What I had in mind was more of a baseline check, before proceeding to the
other tests.
Can't resolve DNS?  All other tests which depend on DNS are skipped.
Can't ping your default router?  Don't bother with any extra network tests.
quoted from Buchan Milne
I'm unaware of a solution to this issue, and I'm considering moving to
another product because of it.
If you know of any products that are really good at handling this, I'd
be interested to hear about them.

I can't think of any in particular.  I've used unicenter way back when and
don't recall this issue, but it's been a while.  And I've only taken a
cursory look at nagios.
quoted from Henrik Størner
Lastly, who is maintaining the debian package for hobbit?  Both the server
and client packages still have the same bugs I reported months ago.
Since there haven't been any Hobbit releases since August, that really
shouldn't come as a surprise.

True, but they are bugs I pointed out since before the release candidate.
In particular, the client postconf script munges the
/etc/default/hobbit-client file and needs to be edited by hand before hobbit
will run.
I'd be happy to provide feedback to whomever is maintaining the package (is
that you Henrik?)

Thanks.
list Scott Walters · Fri, 8 Dec 2006 22:25:05 -0500 ·
quoted from Dan Simoes
I think what this really boils down to is some form of event correlation
mechanism, on top of which you then apply some heuristics (that's a
fancy word for "guessing") to decide what is the core issue.

| If you know of any products that are really good at handling this, I'd
| be interested to hear about them.

Heuristics is poppycock in the datacenter.  Humans are so ridiculously good
at correlating events the effort is completely useless to try and train a
computer to guess.  Now, from an intellectual or research point of view that
may not be the case, but I am pragmatic in the datacenter:  Useful, not
interesting.

My thought to "solve" this problem is the idea of "scenario
fingerprinting."  As I mentioned, trying to teach a computer to learn is
futile, but instructing a computer to look for *known* conditions works
perfectly.  Criminals and problems have a tendency to repeat themselves.

So, rather than deal with "event correlation", I think a better approach
would be an engine that could do state analysis with many rules for a single
scenario. Perhaps it's semantics, but "event correlation" to me implies
events over time, and I don't think you need the time parameter, only the
view of the environment at an instant, the fingerprint.   If the scenario is
recognized, then "react" by disabling and alerting appropriately.
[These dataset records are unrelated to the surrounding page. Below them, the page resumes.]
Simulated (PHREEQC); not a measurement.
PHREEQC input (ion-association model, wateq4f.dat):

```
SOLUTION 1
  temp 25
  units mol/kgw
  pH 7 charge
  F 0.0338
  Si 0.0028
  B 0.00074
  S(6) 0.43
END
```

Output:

Example, say you lose a router in Europe and all the pings die across the
pond (I am in North America).  Generate a "scenario alert" that described
the scenario and disable all the routers/hosts over there.  Odds are if that
router went down once,  it will go down again.

You leverage the ability of a human to correlate with the computers ability
to "keep on the look-out" for "known offenders."  I think this methodlogy
could also be applied to the RRD system stats.

Let the machines do what they are good at, following instructions, and let
the humans do what they are good at, thinking.

Scott